When Obasanjo was elected president in 1999, his first policy was to close Calabar and Port Harcourt seaports, thereby forcing the ports to be run down so that only the Lagos seaport can function.

Aba/Ikot Ekpene road is a federal highway connecting the people of Cross River and Akwa Ibom to Igbo Land and to Lagos. For the past 30 years, successive Nigerian governments, including that of Goodluck Jonathan have refused to rehabilitate the road because it would benefit Igbo States.

The Obasanjo's administration created a Niger Delta Ministry, whose main job was to build roads that alienated Igbo Land. They built East-West road that connects Akwa Ibom to Abuja and the A121 Highway that connects Akwa Ibom State to Lagos. The Nigerian government has money to build news roads outside Igbo speaking areas, but allow federal roads in Igbo land to decay.

On Tuesday, 21st October 2015, president Buhari performed groundbreaking ceremony in Calabar to build a 268 kilometre Superhighway connecting Calabar-Ikom-Kastina-Ala, that would not connect the Igbo States.

There is no attempt by the federal government of Nigeria at even development and this is rightly seen as unfair by Igbos.

In many states of Nigeria like Lagos and Ondo, Igbo traders are subjected to punitive and discriminatory taxes. We recently experienced the closing down of the Mushin market built by Igbos, deportation of Igbos from Lagos, the threat by Oba of Lagos to throw Igbos into the lagoon, Dr Abraham Ariyo asking his friend, when the killing of Igbos in Lagos will begin and the latest economic discrimination against Igbos in Ondo state by imposition of a punitive and discriminatory tax on their businesses.

Igbos are often treated as aliens in their own country. Since independence there has been pogroms against them in North Nigeria. Boundaries of Igbo States were redrawn and oil wells belonging to Igbo States ceded to none Igbo speaking States and the Igbo names of the towns and villages changed. For instance, in Rivers state Obi Igbo became Oruigbo and umukrusu(children of Krusu) became Rumukrusu all in effort to marginalise Igbos.

The 2004 World Bank record of the list of loans Nigeria had taken shows that since 1958, 96% of the loans were used for projects in the Northern Nigeria,

3% went for projects in Yoruba Land and only 1% was spent on a project in Igbo States. Not surprising, the Central Bank of Nigeria has different figures from World Bank. Further more, it is estimated that over $5 billion of those loans were still with the World Bank and never made it to Nigeria.

Since Nigeria's independence from Britain, the federal government of Nigeria has been under-counting Igbos and Yoruba population to the benefit of the Hausas and fulanis. Even though Igbos are everywhere in Nigeria, they are given a figure that is almost half of their real population. The fact is that Igbos make up a far significant population of Nigeria than the federal government is ready to admit. East Nigeria is among the most densely populated part of the world and the region has very high birth rate. The list of the grievances of Igbos is endless and these are the reasons why many have decided that their future lies in Biafra.

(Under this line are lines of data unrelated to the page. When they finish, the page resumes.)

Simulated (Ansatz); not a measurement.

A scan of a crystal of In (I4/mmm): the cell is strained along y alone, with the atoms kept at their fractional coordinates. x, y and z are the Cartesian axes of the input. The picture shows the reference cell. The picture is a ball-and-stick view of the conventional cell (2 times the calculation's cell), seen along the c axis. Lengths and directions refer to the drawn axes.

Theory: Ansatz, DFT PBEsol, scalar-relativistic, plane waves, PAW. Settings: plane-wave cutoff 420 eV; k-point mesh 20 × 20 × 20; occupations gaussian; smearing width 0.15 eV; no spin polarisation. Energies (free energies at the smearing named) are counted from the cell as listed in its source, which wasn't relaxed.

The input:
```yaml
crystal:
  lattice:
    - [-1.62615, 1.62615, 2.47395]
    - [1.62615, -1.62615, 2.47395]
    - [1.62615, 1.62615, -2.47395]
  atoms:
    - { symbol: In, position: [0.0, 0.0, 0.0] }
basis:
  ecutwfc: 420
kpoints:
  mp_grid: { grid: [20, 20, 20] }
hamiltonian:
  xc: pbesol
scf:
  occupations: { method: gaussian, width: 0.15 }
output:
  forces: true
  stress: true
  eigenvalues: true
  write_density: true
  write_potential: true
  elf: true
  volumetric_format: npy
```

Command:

It would therefore be a monumental mistake and lost opportunity, for the federal government to think that it can suppress the right and legitimate aspiration of Igbos not be discriminated against and live free in their own country.

Therefore, I condemn in the strongest of terms, the use of security agencies and the abuse of the law by the federal republic of Nigeria to criminalise those who are going about their self determination in a peaceful and democratic ways. I call on the federal government of Nigeria to release Nnamdi Kanu and all the others protesters in its custody immediately as they are prisoners of conscience, imprisoned becaused of their political views and convictions. The federal government of Nigeria must realise that those who make peaceful Change impossible, make violent change inevitable.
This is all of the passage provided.